The UN Special Rapporteur on Human Rights Defenders stated that counter-terrorism laws had increased secrecy provisions in legislation and that the cumulative effect of these laws had been to create significant barriers to reporting on human rights abuses and to whistleblowing related to misconduct in governmental office. The Human Rights Committee expressed serious concern with respect to the necessity and proportionality of counter-terrorism powers including control orders, stop search and seizure powers, preventive and post-sentence detention order regimes and the revocation of citizenship.

The Special Rapporteur expressed his alarm that state and territory governments had legislated constraints upon freedom of assembly, especially through laws restricting legitimate, peaceful protest, including environmental protest. The Rapporteur came down hard on Australia’s metadata laws. These required telecommunications providers to retain every Australians’ metadata for two years and permitted a host of governmental agencies to access metadata which could be used to identify journalists’ confidential sources.

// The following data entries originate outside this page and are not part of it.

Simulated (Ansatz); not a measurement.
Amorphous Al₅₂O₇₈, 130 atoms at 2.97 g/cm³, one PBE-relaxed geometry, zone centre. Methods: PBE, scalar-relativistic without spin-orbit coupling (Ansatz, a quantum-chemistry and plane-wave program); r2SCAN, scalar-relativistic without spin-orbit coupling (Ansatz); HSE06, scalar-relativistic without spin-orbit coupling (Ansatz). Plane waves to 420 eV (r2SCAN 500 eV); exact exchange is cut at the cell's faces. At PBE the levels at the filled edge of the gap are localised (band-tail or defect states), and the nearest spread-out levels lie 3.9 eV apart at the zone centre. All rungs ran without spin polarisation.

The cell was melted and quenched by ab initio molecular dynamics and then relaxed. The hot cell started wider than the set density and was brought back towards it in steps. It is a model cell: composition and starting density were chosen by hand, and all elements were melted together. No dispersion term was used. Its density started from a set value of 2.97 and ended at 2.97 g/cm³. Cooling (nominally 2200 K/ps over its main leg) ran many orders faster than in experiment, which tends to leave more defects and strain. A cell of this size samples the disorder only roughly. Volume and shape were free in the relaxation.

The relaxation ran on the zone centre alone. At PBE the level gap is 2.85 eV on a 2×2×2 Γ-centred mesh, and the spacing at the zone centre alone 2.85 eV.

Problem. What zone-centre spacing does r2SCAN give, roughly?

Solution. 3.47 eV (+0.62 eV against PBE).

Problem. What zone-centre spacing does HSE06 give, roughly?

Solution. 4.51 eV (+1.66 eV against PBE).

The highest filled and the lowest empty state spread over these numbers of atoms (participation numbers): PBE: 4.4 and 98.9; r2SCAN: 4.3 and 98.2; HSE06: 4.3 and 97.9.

The UN Human Rights Committee was critical of the absence of a requirement of a judicial warrant as the precondition for access to metadata. It recommended strengthening the safeguards against arbitrary interference with the privacy of citizens by introducing greater judicial control over access to the metadata held and maintained by private telecommunications providers.

The same committee expressed deep concern that new laws enacted in Australia have increased the penalties for unauthorised disclosures of governmental information. These laws have already begun to have a chilling effect on freedom of expression and contributed to the intimidation of journalists engaged in legitimate investigation of alleged governmental wrongdoing. The ongoing prosecution (persecution) of Witness K and Bernard Collaery SC is the most damning example.

Every one of the seven major UN Human Rights Treaty Bodies criticised Australia’s human rights performance in those three key areas. But international condemnation was not limited to them alone. The compilation document published by the OHCHR travelled far more widely. To take some relevant examples: the Committee on the Elimination of Racial Discrimination noted that disturbing reports had emerged regarding discrimination against Australia’s indigenous peoples. It expressed concern more generally that racism, racial discrimination and xenophobia had been on the rise.

The Committee on Economic, Social and Cultural Rights criticised the lack of progress made in closing the gender wage gap and the concentration of women in low-paid sectors of the economy and part-time work. The Human Rights Committee deplored violence against women and domestic violence in particular. It observed that violence occurred most widely against indigenous women and women with disabilities. The existence of widespread sexual harassment of women in the workplace and in education was a source of very considerable concern.

The Committee on the Rights of the Child was troubled by the fact that victims of sexual abuse by Catholic clergy had been required to sign deeds of release preventing them from pursuing justice through the courts. Further, it recommended that the age of criminal responsibility be lifted from 10 to 14 years. The Committee urged Australia to register all children, in particular indigenous children, at birth.

The Committee on Economic, Social and Cultural Rights expressed alarm at the increase in carbon dioxide emissions and Australia’s continuing commitment to new coal mines and coal-fired power stations. The Childrens’ Rights Committee urged Australia, for inter-generational reasons, to reduce its greenhouse gas emissions by establishing targets to phase out the use of coal and accelerate a transition to renewable sources of energy.

The Special Rapporteur on the situation of human rights defenders sharply criticised the Australian government for undermining the work of the Australian Human Rights Commission. He recommended the establishment of an independent inquiry into the attempts by Ministers and senior government officials to intimidate and denigrate the Commission and its former President, Professor Gillian Triggs, amongst other things.

It is remarkable that Australia’s principal critics during the universal review process have been diplomatic representatives from other Western democracies. Australia remains the only Western democracy without a Charter of Rights. Time perhaps to rethink this omission.